At the August Tulsa Community College Retirees’ meeting, the Book Whisperer scored books! Don Mathieson presented a quiz on Oklahoma trivia, and I won! The first prize was How Do You Go to the Bathroom in Space? by William R. Pogue. As a bonus, Don also gave me a copy of Oklahomeland (Okla Home Land) by Jeanetta Calhoun Mish, 2017-2018 Oklahoma Poet Laureate. Of course, the prizes came with strings: write reviews.
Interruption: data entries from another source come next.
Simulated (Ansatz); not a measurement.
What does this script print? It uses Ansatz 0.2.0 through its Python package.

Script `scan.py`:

William R. Pogue was born in Okemah, OK. He earned his BS from Oklahoma Baptist University and an MS in mathematics from Oklahoma State University. He also received an honorary doctorate from Oklahoma Baptist University. He served in the Air Force and became an astronaut as well as a teacher, public speaker, and author.
As an astronaut, he was commander of the last crew of Skylab where the members set a record of 84 days which remained unbroken for twenty years. During their time in orbit, the crew completed a number of research experiments.
How Do You Go to the Bathroom in Space? has an introduction by John Glenn. In that introduction, Glenn ends with “I urge all readers to develop an inquisitive approach to the world around you. That is the first step toward solving the challenging puzzles and intriguing mysteries of life.” That’s good advice for all.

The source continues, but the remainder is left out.